Sue Mingus had started protecting her husband's musical legacy even before he died, actively working to remove pirated copies of his work from stores. In the liner notes for Revenge! The Legendary Paris Concert, she wrote, "For years I have rifled through record bins around the world, while on tour, removing illegal Mingus product. I have done this while Charles Mingus was alive and since his death. . . I have stood in the center of record stores and ripped open the difficult plastic CD covers and left them sitting on top of bins. With the exception of Paris, and one store in Chicago, I have never been stopped."
After her husband's death, Sue Mingus worked with musicologist Andrew Homzy to catalog the late composer's vast archives. In 1988, she received an NEA Music Fellowship of $20,000 to support "the continuing process of organizing, cataloging, reconstructing, and preserving the scores, recordings, memorabilia, and musical and critical commentary of bassist and composer Charles Mingus."
|". . . let my children hear music-for
God's sake-they have had enough noise."
-- Charles Mingus
from the liner notes for Let My Children Hear Music
During the cataloging process, Homzy discovered the 500-page score for Epitaph, a symphonic work of more than 4,000 measures composed by Charles Mingus over several decades. Comprising 19 movements for 31 musicians, Epitaph has a playing time of more than two hours.
With the support of an NEA Jazz Special Projects grant of $30,000, Epitaph premiered at Lincoln Center's Alice Tully Hall in June 1989, a decade after the composer's death. A Billboard review raved, "Gorgeous melodies give way to dark, dense sonorities; tempestuous pronouncements contrast with gospel-inspired petitions. It reflects perfectly Mingus's restless, exploratory nature." The New Yorker enthused that the work, "represents the first advance in jazz composition since Ellington's Black, Brown, and Beige, written in 1943."
In 1992 the Library of Congress acquired the Charles Mingus archives from Sue Mingus, noting in the press release announcing the acquisition that it would "promote the Mingus creative legacy by performances, recordings, lectures, and publications so that his art can be better and more fully and even more appropriately appreciated by the public we serve." The purchase was especially significant as it was the Library's "most important acquisition of a manuscript collection relating to jazz" as well as its first acquisition of materials by an African-American composer.
Housed in the Library's Music Division and Recorded Sound Reference Center, the collection comprises approximately 15,000 items, including scores, the bassist's personal and business correspondence, photographs of the Mingus family, paper memorabilia, and voice and music recordings.

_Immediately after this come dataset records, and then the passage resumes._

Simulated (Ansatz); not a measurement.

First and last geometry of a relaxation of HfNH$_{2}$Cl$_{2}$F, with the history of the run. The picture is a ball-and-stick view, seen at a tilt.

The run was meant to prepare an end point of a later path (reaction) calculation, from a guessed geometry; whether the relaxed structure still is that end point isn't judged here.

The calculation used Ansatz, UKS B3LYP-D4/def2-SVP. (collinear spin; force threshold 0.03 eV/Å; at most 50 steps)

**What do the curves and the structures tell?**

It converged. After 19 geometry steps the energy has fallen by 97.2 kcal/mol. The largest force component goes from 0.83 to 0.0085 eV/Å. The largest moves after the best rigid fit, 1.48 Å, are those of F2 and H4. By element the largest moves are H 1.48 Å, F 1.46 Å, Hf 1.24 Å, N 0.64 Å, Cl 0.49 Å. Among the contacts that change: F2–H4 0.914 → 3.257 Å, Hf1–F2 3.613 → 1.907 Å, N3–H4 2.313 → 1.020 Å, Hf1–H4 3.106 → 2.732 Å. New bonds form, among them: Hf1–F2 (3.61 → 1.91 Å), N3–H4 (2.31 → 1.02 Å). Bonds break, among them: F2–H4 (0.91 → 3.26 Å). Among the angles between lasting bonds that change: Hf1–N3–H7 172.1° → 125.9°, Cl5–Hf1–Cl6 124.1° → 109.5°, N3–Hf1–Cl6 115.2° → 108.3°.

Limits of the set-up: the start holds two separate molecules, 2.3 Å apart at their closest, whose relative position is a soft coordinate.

Sue Mingus continues to shepherd her husband's legacy, including three bands--Mingus Big Band, Mingus Orchestra, and Mingus Dynasty; a record label devoted to recordings by Charles Mingus and of his music; a comprehensive Mingus Web site; and the Let My Children Hear Music foundation, which provides jazz education programs at the high school and college level. In the recent All About Jazz interview, she notes, "... Charles as a bandleader and virtuoso bass player is past. That is gone forever. We have records, but what is living, breathing, is the music itself. These musicians, as you say, keep it alive--you know, music dies if it's not played. But I think that Charles left such a huge body of composition that it's not going to be buried anywhere, whether I'm around or not."